Look at a movie like Sophie’s Choice (For which I vastly prefer the book for reasons I won’t get into here.) Compare the cold efficiency of the Nazis there to the more childlike evil in Schindler’s List. “I pardon you.” The Nazis were more evil than an impressionable baby lacking impulse control.
Oh certainly, but look who we're talking about, the guy who made Raiders of The Lost Ark (A fave of mine from him) The Nazis are a gag. There's a certain catharsis in deliberately defanging modern history's most grim villains by painting them as less human or infantile or buffoons. Even Chaplain did that. It's a movie hallmark, & I don't think Spielberg has it in him to paint a picture of them that sees them as truly real. I often wonder what Spielberg's impression of Jojo Rabbit was, which seemed to go even farther at playing off the theme less seriously than even Benigni did, or Inglorious Basterds, which takes things into utter absurdity.
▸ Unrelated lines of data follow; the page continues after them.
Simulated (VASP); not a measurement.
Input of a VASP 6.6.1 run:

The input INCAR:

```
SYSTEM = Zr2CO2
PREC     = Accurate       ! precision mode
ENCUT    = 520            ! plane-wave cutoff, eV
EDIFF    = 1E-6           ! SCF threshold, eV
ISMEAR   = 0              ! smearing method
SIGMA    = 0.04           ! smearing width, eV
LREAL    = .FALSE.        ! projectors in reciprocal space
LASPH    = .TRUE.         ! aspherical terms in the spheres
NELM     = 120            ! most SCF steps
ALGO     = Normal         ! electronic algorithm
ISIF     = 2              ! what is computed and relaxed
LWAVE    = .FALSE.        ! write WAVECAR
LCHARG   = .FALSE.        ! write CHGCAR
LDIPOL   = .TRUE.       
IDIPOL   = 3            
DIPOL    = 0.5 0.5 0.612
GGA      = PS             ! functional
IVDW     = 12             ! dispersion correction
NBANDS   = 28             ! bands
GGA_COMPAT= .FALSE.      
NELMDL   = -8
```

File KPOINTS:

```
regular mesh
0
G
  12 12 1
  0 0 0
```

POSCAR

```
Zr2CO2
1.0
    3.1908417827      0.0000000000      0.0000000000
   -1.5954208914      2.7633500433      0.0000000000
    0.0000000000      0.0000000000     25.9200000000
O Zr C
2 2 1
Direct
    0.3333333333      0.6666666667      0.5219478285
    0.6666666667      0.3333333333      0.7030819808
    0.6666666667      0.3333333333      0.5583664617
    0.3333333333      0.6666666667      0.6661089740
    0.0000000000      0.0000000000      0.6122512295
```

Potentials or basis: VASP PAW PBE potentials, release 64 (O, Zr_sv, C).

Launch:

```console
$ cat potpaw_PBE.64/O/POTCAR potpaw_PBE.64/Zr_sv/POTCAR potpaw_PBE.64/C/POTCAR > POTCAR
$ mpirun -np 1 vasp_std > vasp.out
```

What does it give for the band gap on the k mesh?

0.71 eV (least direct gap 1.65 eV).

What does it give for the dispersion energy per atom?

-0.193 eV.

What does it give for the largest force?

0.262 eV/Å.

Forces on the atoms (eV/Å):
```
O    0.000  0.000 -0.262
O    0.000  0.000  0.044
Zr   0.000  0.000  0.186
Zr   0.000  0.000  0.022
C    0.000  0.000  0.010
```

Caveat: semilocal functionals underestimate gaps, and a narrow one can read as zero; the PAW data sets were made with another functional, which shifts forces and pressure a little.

I always found it interesting & slightly hypocritical, that he came out against Benigni's La vita è bella (Which I adore) for not handling the topic more seriously, when Schindler's List itself suffers from what I call Silver Lining syndrome. It's not actually a story about the evil of the Holocaust. It's about the one German anyone knew anything about, that did something good during the holocaust. It's the same with Saving Private Ryan. Not a war movie about what terrible & violent things soldiers had to do to other men (For that movie go see Platoon) Spielberg's is about men dying in a war to save someone. These are extremely choice story selections that are almost at odds with the reality of the events, which leads me to think that despite all his variety of film genres, he wouldn't be able to do a dark movie, like Platoon or Fury. Kubrick on the other hand? That dude can be funny or dark
Oh, also let me add to this earlier thought with the on topic Hitchcock too. He can stretch in ways Spielberg couldn't imho, where a movie like Psycho was more sinister than anyone was even ready for, & yet, To Catch a Thief while having an adult plot, was very playful, uncharacteristically so maybe even.

I'd say A Color Purple was the closest Spielberg ever got to being gritty the way others can, & even that, as wonderful as it is, is not quite. He's, at his core, our fantasy man. He can brush us up against dark realities, but can only do so if there's some element of a bright side or silver lining.
 
which leads me to think that despite all his variety of film genres, he wouldn't be able to do a dark movie, like Platoon or Fury.


His version of War of the Worlds was probably him at his darkest. That and parts of A.I, which he ironically acquired from Kubrick, were quite dark, though I don't know if that was Kubrick or Spielberg's call.
 
Now it is; the word ''read'' will clear up the fog now that's been added. But if you feel that knowing the answer is the same as telling it (as the Card is certain I shall), I can only conclude it's a good thing we cannot leave as the doors are locked from the outside. I'm a koala of my word. I ain't telling.

Are you having a stroke?
 
I remember Cameron’s interview with Spielberg about Jurassic Park and how he would have made it R rated. It would have been nice to have seen that movie.

But I think NO COUNTRY FOR OLD MEN is fully the equal of what any of the above have ever done.

I would have paid a weeks wages just to have watched a younger Steven’s face as that nihilistic masterpiece washed over him. He could have recoiled in horror, bless him. He once said that he re-watched Invaders from Mars hoping to “will” the possessed father into not slapping his son…that…some how…the act of Spielberg watching a movie could change it. Now—that’s a hallmark of a Maker. Same with another favorite of mine…although a very different man—John Waters.

He watched some Sci Fi schlock and when the rest of the kids were disappointed that it was just movie magic—-THAT was what turned John on to film. These vignettes are what make life.
 
Hitch.

Spielberg is a great (and I do mean GREAT) popular filmmaker, but with Hitchcock you always had the sense of being in the presence of a singular mind with a distinctive vision all his own. Nobody, but nobody, else could have made his movies, regardless of technical skill, because nobody else saw the world with his unique quirks and obsessions.